Not a crime novel or fantasy even if extraneous factors like a terrible earthquake that devastates the state of Israel and causes its enemies to ally to force its final destruction, but a terribly idiosyncratic first novel in 10 years from the author of Everything is Illuminated which I was a great admirer of. The aforesaid cataclysm serves as a background for the slow, finely-etched falling apart at the seams of a Jewish family in Brooklyn. At times truly hilarious and with offspring even more literate and annoying than those in the Outnumbered TV sitcom, this is also a serious examination of modern angst and, at the same time, a devastating X-ray of the intellectual male of the species (as closely modelled on the author himself who went through a divorce with wife and writer Nicole Kraus during the gestation of the novel). It's a book that people will love and hate, a long book, a major book, a curious book. But who said novels were mere entertainment (although at times I did laugh out very loud...)? ~ Maxim Jakubowski
God asked Abraham to sacrifice his beloved son Isaac, and Abraham replied obediently, 'Here I am'. This is the story of a fracturing family in a moment of crisis. Over the course of three weeks in present-day Washington DC, three sons watch their parents' marriage falter and their family home fall apart. Meanwhile, a larger catastrophe is engulfing another part of the world: a massive earthquake devastates the Middle East, sparking a pan-Arab invasion of Israel. With global upheaval in the background and domestic collapse in the foreground, Jonathan Safran Foer asks us - what is the true meaning of home? Can one man ever reconcile the conflicting duties of his many roles - husband, father, son? And how much of life can a person bear?

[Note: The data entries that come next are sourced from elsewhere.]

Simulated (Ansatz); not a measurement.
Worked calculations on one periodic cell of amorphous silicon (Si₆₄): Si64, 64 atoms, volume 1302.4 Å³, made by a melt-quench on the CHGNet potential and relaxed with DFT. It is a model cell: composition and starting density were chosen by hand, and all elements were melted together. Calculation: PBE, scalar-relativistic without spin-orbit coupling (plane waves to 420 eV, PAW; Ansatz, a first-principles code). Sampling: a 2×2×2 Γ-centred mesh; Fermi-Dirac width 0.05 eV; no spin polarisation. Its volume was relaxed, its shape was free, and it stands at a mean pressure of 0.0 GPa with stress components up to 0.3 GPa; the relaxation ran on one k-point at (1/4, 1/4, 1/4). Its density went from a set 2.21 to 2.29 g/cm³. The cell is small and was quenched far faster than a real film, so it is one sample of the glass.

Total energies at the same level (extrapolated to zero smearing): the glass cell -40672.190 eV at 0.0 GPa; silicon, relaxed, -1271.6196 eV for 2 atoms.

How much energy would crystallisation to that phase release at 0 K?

'A brilliantly acrobatic imagination' Sunday Times
'Foer writes like a dream... big-hearted, courageous and jaw-droppingly clever' -- Deborah Moggach
Author
About Jonathan Safran Foer
Jonathan Safran Foer was born in 1977 in Washington, D.C. He is the author of Everything Is Illuminated, Extremely Loud and Incredibly Close, and Eating Animals. Everything Is Illuminated won several literary prizes, including the National Jewish Book Award and the Guardian First Book Award. His stories have been published in The Paris Review, Conjunctions and the New Yorker. Foer teaches Creative Writing at New York University.